An Australian coroner’s inquest into crewmember deaths aboard the 800-foot coal carrier Sage Sagittarius is looking as murky as an Agatha Christie mystery, exposing the dark underbelly of flag-of-convenience ships that employ people who are desperate for work, under appalling conditions.

Nicknamed the “Death Ship,” the Japanese-managed, Panamanian-flagged Sage Sagittarius was on its regular run from Kudamatsu, Japan, to Newcastle, Australia, to pick up a load of coal when the ship’s 42-year-old chief cook, Filipino Cesar Llanto, vanished, presumably lost overboard, 450 nautical miles northwest of Cairns, Australia, on Aug. 30, 2012. On Sept. 14, the ship’s chief engineer, Hector Collado, 57, also a Filipino, fell 36 feet down an engineering shaft after a blow to the head as he prepared to disembark at Newcastle, where the ship was docked.
A third man, Kosaku Monji, 37, an operations superintendent for Hachiuma Steamship Co. Ltd. — the Japanese company that manages Sage Sagittarius — was crushed to death in a conveyor belt as it unloaded coal from the ship in Kudamatsu on Oct. 6. Monji had joined the ship in Australia, after the deaths of the two crewmen.
His death was not a subject of the New South Wales Coroner’s Court inquest this summer. A Japan Transport Safety Board inquiry concluded Monji’s death was accidental, noting that Sagittarius’ entire 24-man crew had rotated out in Newcastle.
Yet three workers dying in six weeks on the 15-year-old carrier is an unprecedented number of losses in such a short time. Testimony at the inquest revealed that this was a ship in disarray. There had been bullying, “intense conflict and mutual mistrust” among the crew, harassment of a gay crewmember and a “culture of silence” on board at the time of the first two deaths, the Australian Associated Press reported.

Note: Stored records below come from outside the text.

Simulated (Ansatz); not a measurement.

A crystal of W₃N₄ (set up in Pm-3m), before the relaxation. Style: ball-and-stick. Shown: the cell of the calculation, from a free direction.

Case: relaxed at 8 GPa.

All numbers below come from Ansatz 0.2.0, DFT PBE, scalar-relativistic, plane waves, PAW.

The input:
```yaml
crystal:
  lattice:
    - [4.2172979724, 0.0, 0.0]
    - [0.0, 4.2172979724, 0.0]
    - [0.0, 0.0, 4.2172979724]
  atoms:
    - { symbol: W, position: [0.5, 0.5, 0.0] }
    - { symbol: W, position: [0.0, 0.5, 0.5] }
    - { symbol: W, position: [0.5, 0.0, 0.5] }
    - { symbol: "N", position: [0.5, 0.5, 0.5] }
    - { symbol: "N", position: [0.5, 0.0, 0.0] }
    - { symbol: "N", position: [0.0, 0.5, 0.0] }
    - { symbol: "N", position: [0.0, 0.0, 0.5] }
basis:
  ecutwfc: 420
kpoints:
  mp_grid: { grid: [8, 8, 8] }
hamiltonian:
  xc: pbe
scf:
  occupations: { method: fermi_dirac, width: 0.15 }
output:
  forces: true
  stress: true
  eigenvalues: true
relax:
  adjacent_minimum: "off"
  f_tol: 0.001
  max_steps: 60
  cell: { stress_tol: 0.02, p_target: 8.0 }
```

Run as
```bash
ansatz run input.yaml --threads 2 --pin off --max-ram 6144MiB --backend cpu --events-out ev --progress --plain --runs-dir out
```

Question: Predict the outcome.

Contributing to the disorder and poor morale, the captain, Venancio Salas Jr., 44, acknowledged to the court he had been selling mail-order handguns to his crew and reaping a commission from the sales, a violation of company policy. Some of the crew alleged that many bought guns just to stay in Salas’ good graces.
Philip Strickland, counsel to coroner Sharon Freund, says there had been a culture of silence on the ship and a climate of “fear or intimidation” that made it difficult for the Australian Federal Police to investigate the case. The hearings probed intrigue involving Jessie Martinez, a 26-year-old gay galley hand who had been at sea just two months. Martinez — and other crewmembers — alleged that Salas bullied, teased and assaulted him after he was “outed.” Salas denied the allegations in Skyped testimony from the Philippines, saying he had punched the green seaman in the stomach because Martinez had boasted he had rock-hard abs and whacked him in the rear end with a slipper at a ship’s party after warning him to stop dancing provocatively.
The federal police say crew testimony also revealed that Martinez — encouraged by shipmate Raul Tunacao Vercede, a 34-year-old veteran engine oiler — had written a complaint against the captain on Llanto’s computer and planned to file it with the International Transport Workers’ Federation in Australia. The complaint detailed Martinez’s grievances against Salas, as well as the captain’s moonlighting as a gun dealer. The coroner learned that Llanto, a mentor of Martinez’s, had strongly advised the young crewman not to file the complaint because it would reflect poorly on those who helped him get his merchant mariner job, and that Llanto and Vercede had argued bitterly over the matter.
Ultimately Martinez decided not to file the complaint and went to the captain to tell him he had decided not to. Strickland says Salas found out about the plan on the morning of Llanto’s disappearance and ordered Martinez to delete it from Llanto’s laptop.
Other tensions surfaced, as well. One crewmember testified that he overheard Salas and Llanto arguing in the ship’s galley a week before the cook’s disappearance about an order the captain had given to serve less food to the crew, which would have reduced the galley budget and benefited the captain financially.
At least one crewmember testified that he “feared for his life” after Llanto disappeared. Others disembarked at Port Kembla after the incident, also because of fear, and one crewmember testified that engineer Collado, who died in the fall, had “not been sleeping well” in the days before his death. “At the very time of [Llanto’s] disappearance and [Collado’s] death, there was intense personal conflict and mutual mistrust among the crew,” Strickland said at the court hearing.

Adding more mystery to the case, audio recordings from the ship’s upper decks for the period when Llanto disappeared, which were supposed to be on the ship’s voyage data recorder, were overwritten rather than saved, as required by law, representatives of Hachiuma Steamship reported to the court. No reason was given for the oversight.
The Coroner’s Court had not determined Llanto’s or Collado’s cause of death as of mid-July, and federal authorities had filed no charges, though the cases are three years old. However, Australian Regional Media, one of the country’s largest newspaper publishers, and Four Corners, an investigative television program, published series on the deaths this past June, which stirred up a political hornet’s nest and an Australian Senate inquiry into flag-of-convenience shipping.
Flag-of-convenience refers to the practice of shipping companies registering a vessel in a country with lax rules and regulations, such as Panama, Liberia or the Marshall Islands. The ship flies the flag of the “host” nation. The practice reduces operating costs and enables a shipper to avoid tougher regulations in its true home country.
“The murky world of FOC shipping needs to be investigated,” says Dean Summers, the Transport Workers’ Federation’s Australia coordinator, in a statement. “Intimidation, bullying and harassment are often an unfortunate part of life on board FOC vessels, and it’s allowed to happen because of jurisdictional blurred lines and a lack of regulation.”